It is, in short, the sonic embodiment of a reckoning.
Fifty years on, Morricone’s blistering, beautiful and spellbinding music for Once Upon a Time in The West has lost none of its potency.
A score that inspired a movie
Most films have their composers put music to images far into post-production. These days, temp tracks are common right until the last possible moment. But such was Leone’s faith in his collaboration with Morricone, which had already spawned the hit ‘Dollars’ trilogy, he had him compose the key themes before filming – and played the music during the shoot in order to inspire his cast.

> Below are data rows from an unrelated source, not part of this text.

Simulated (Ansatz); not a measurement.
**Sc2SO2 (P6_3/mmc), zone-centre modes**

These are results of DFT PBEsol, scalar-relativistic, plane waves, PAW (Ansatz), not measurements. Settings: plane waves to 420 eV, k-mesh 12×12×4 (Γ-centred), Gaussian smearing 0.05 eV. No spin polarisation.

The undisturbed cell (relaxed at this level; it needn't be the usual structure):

What inspiration those actors must have received.
Morricone’s beautiful main theme for Once Upon a Time in the West, which first plays as Claudia Cardinale’s Jill arrives alone at the train station, perfectly captures and drives home the bittersweet essence of Leone’s film.
Edda Dell’Orso’s haunting operatic vocals, accompanied by shudder-inducing chimes and strings, are mournful and heart-breaking. They evoke a sense of boundless loss and longing.
But then the orchestra builds to a triumphant flourish as the camera rises to show us the expanding bustle of activity, and rise of civilisation, against the stunning, expansive backdrop of the Old West.
The marriage of music and visuals reflects the pioneer spirit of the shifting landscape, and Jill’s hope for a better life, but also the brutality and despair that ‘civilization’ is bringing with it. The coming railroad literally sends death out into the frontier in the shape of Henry Fonda’s ruthless enforcer, Frank, who guns down Jill’s new husband and his family in a bid to secure their land. Against this dichotomy, the music is unspeakably moving.
Tragedy, mystery and conflict
As for the aforementioned harmonica piece, it’s a visceral, exciting counterweight to the soaring main theme.
It almost always accompanies impending bloodshed or – at the very least – the threat of it. Cleverly integrating the character’s own playing into the score, it blurs the lines between the sound of the film’s reality, and our own as a viewing audience.
Almost all of the film’s principal characters are tragic in some way, and Morricone’s score reflects that. Through sorrowful music cues, it even finds room to make us feel some semblance of pity and empathy for corrupt railroad tycoon Morton – who dreamed of reaching the Ocean, but is left crawling helplessly towards a puddle with the sadistic Frank leering over him.
The sound of silence
There’s irony, of course, in the fact that no music whatsoever appears in the iconic, slow-burning opening sequence – save for Bronson’s spine-tingling burst of harmonica.
But the movie’s use of tense, suspenseful silence at key moments only makes the arrival of Morricone’s score more impactful. When the aforementioned harmonica breaks the air of stillness, it induces an eerie, foreboding thrill; as surprising for us as it is for Frank’s doomed henchmen.
The murder of McBain and his children, meanwhile, is another scene that uses the lack of sound quite deliberately to build tension before and during the terrible act itself.
The soundtrack surges to life only as Frank’s posse themselves emerge from their hiding places once the deed is done. Again, it is scintillating.
As if to sum up Morricone’s contribution, Bronson’s quiet, watchful character speaks only sparely – preferring to let his harmonica (and Bronson’s brilliantly craggy yet expressive features) do the talking.
Harmonica’s simmering emotions under a cool, collected exterior, and the question of just how Frank wronged him, are resolved in cathartic fashion at the film’s end. In a reversal of the opening scene, his vengeance theme plays once more for a harrowing, revelatory flashback, before we suddenly snap to music-free silence for the showdown’s pay off.
The greatest ‘spaghetti western’ – the greatest score?
Morricone’s score for Once Upon a Time in The West may not be as ingrained in popular culture as his music for The Good, The Bad and The Ugly, or the other ‘Dollars’ films for that matter.
But the film is arguably the greatest of Sergio Leone’s ‘spaghetti westerns’: profound, emotional, and thematically rich, as well as being atmospheric, captivating of vision, and – above all else – majestic of music.
It is the culmination of Leone’s immersion in the violence and wonder of the American West, and of Morricone’s musical imagining of that backdrop.
Now 89, Morricone is still producing great music. But even among a career of celebrated highs, 50 years on Once Upon a Time in the West stands as his opus. An unparalleled driving force of the images and story it serves.